Is this a fair cost?

But all else is rarely equal. When comparing prices I generally gravitate towards the higher end. Last summer we had a new heat pump installed. We got 4 bids for the job. $8K, $7K, $11K, and $13K. We chose the $11K, and price was certainly not the first deciding factor. We chose the company with the best products and service, and we would have paid $13K for that company to do the work.

It’s also not that simple for auto service. Do you want to go to the cheapest shop or the most expensive one? Which one will have the best quality? Look at it this way, going back to the original poster’s example. He needed a belt tensioner. He can go to the dealer, buy part #ABC123 for $100 and get a 12mo/12,000mi warranty with it. I use the same part, charge him $120, and give a 3/36 warranty on the job. Which is a better value?

Yes, we were often times more expensive than the dealer for the same work. Yes, we often got the job over the dealer.

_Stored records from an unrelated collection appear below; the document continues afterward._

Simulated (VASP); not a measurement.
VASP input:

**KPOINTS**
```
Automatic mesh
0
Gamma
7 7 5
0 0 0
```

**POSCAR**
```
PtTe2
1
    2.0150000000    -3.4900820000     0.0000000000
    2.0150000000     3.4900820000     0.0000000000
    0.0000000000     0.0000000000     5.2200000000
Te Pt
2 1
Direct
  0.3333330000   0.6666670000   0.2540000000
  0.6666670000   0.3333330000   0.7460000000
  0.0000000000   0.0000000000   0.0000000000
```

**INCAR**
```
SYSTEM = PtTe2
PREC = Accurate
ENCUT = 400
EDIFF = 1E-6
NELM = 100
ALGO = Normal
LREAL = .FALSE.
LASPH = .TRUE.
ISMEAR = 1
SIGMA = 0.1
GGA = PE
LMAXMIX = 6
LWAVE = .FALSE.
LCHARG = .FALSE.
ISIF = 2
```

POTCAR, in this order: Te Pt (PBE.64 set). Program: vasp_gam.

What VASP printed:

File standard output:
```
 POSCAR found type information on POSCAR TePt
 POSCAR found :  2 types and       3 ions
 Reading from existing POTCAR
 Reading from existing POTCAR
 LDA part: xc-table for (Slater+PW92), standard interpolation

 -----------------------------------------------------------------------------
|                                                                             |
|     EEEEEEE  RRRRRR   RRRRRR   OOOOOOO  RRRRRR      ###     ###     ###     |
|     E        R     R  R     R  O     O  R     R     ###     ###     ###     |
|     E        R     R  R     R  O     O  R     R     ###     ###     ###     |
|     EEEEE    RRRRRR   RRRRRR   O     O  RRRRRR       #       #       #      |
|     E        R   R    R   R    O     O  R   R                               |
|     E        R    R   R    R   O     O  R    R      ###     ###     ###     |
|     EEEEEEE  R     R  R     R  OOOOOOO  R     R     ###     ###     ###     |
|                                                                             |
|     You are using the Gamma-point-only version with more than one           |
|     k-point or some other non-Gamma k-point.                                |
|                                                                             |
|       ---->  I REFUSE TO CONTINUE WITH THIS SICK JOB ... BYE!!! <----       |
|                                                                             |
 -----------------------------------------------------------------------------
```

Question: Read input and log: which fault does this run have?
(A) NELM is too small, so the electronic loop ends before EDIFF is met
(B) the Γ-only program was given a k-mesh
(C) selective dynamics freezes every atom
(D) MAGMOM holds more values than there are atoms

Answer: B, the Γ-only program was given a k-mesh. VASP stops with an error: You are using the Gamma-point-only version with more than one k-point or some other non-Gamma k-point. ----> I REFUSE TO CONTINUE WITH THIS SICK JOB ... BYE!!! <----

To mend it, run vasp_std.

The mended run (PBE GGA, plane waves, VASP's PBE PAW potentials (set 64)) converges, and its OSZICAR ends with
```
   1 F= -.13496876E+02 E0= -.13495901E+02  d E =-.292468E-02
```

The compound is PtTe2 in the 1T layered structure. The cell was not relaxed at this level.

Amen to that. I am in northern VA. Generally once a week I go to Williamsburg and the difference is noticeable.

Some areas almost have to itemize, because the parts are taxable and the labor is not.

1 Like

I generally go with the middle estimate, to be honest, or the mid priced item if I’m purchasing something. The cheapest is lower quality. The highest, I’m wasting money or paying for a high end name. That’s my system, if I don’t know anything else about what I’m buying :laughing:.

1 Like

In this example, I’d go with the cheaper option, all else equal. Same part, same chance of failure. I never buy the “extended warranty”, which is basically what’s being sold for the extra $20. That being said, if I knew you or knew your shop and knew they did great work, etc., I wouldn’t be price shopping over 20 bucks.